Wednesday, December 29, 2004
Another New Year's Resolution to be Broken
by Tom Bozzo
Before the holidays, my stack of reading material included:
Then I was out doing some Christmas book shopping, and couldn't resist a copy of Susanna Clarke's Jonathan Strange & Mister Norrell at 30% off list.
At my mother-in-law's, I picked up her copy of Cornel West's Democracy Matters out of curiosity.
At the Edina Galleria this afternoon, with a half-hour to kill while Suzanne was shopping elsewhere, I couldn't resist trade paperbacks of Eric Schlosser's Fast Food Nation and Michael Chabon's The Amazing Adventures of Kavalier & Clay.
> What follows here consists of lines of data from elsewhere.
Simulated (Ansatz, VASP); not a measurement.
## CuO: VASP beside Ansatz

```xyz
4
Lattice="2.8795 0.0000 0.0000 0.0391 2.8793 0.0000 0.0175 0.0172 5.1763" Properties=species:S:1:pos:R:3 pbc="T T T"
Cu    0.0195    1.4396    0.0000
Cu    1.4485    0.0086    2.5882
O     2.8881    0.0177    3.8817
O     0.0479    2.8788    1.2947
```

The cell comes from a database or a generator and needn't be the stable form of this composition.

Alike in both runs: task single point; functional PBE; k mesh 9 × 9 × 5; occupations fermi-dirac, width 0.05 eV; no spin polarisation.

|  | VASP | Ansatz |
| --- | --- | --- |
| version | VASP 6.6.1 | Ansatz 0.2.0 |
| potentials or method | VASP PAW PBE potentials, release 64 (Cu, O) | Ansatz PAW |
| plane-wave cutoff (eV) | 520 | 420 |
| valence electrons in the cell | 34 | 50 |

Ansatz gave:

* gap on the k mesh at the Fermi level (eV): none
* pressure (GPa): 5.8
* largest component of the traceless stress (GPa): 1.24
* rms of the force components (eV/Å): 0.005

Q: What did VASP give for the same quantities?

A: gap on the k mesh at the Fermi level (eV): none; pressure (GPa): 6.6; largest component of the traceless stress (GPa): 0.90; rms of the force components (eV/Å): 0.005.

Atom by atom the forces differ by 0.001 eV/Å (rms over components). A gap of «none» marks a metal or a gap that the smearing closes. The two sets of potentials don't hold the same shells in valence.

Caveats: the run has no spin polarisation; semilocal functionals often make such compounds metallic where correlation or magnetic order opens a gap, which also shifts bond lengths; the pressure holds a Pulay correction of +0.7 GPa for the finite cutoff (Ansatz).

In a perfect world, I'd blog in the early morning and read in the late evening. The former, however, is subject to the toddler wake-up schedule. When John is up early, the temptation is to reclaim blogging time from the end of the day. The extent to which this has happened makes the above material look like a few months' bedtime reading. Add the presence of the west side Borders three blocks from the office, and the probability that this resolution will be broken looks close to unity.
This is a resolution I shouldn't even bother making. Nevertheless, I really should at least try to get through my reading backlog before I bring more books in the house.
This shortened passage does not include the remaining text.